This 2003 paper is obviously not talking about the LEAF's particular Lithium chemistry, but I believe the behaviors it describes are typical. Capacity fade is discussed on pg 7, Fig 5, which I display below:
Image

The chart shows that capacity fade slows for all temperatures as the SOC is reduced from 10% to 80% to 60% SOC. At high state of charge the Li-ions are concentrated on the graphite electrode. My understanding is that the primary loss process takes place at this electrode, so it seems reasonable that this process would slow as the SOC lowers.

Re: Early Capacity Losses-Was(Lost a bar...down to 11)

Posted: Fri Sep 07, 2012 4:20 pm
by GeekEV
tbleakne wrote:The chart shows that capacity fade slows for all temperatures as the SOC is reduced from 100% [EDIT: I'm assuming you meant 100% here not 10%] to 80% to 60% SOC. At high state of charge the Li-ions are concentrated on the graphite electrode. My understanding is that the primary loss process takes place at this electrode, so it seems reasonable that this process would slow as the SOC lowers.
Except that graph seems to show that at 55C the 80% SOC level will fade MORE than the 100% SOC level. Does that suggest that at extreme temperatures you're better off charging to 100% SOC as often as possible? :shock:

Re: Early Capacity Losses-Was(Lost a bar...down to 11)

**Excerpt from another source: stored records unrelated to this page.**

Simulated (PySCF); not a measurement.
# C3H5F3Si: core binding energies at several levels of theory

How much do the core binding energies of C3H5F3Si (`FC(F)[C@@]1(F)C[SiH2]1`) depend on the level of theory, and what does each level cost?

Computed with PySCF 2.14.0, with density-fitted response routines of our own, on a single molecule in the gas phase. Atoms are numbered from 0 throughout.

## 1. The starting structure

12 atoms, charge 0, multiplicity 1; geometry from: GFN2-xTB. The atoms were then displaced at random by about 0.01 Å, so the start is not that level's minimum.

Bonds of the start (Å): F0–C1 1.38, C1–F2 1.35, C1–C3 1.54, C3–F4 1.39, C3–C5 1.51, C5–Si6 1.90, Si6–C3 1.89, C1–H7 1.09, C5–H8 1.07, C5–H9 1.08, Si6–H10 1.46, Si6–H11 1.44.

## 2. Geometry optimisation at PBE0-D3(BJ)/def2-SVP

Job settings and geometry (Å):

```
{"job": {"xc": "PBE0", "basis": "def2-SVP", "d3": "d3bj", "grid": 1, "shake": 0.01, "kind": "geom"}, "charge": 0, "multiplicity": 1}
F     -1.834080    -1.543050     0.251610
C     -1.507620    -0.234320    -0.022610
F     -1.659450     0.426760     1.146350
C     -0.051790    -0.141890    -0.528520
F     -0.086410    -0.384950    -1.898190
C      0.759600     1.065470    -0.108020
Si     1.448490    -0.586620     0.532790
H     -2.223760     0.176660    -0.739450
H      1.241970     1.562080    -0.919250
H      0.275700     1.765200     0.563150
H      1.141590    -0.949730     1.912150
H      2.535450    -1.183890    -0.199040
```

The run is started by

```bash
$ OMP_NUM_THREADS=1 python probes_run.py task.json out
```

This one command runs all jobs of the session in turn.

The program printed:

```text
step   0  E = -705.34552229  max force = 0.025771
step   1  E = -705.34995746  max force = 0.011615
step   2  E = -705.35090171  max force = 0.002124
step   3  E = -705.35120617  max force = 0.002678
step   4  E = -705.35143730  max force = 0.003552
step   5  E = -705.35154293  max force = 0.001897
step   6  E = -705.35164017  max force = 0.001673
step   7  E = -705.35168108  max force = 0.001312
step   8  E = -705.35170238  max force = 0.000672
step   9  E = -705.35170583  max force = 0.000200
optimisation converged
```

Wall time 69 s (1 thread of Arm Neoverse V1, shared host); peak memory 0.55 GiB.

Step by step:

Posted: Fri Sep 07, 2012 4:23 pm
by mwalsh
GeekEV wrote:Except that graph seems to show that at 55C the 80% SOC level will fade MORE than the 100% SOC level. Does that suggest that at extreme temperatures you're better off charging to 100% SOC as often as possible? :shock:
So it's not just me who saw that then? I just finished a couple of beers, and had already discounted it as an alcohol fueled delusion.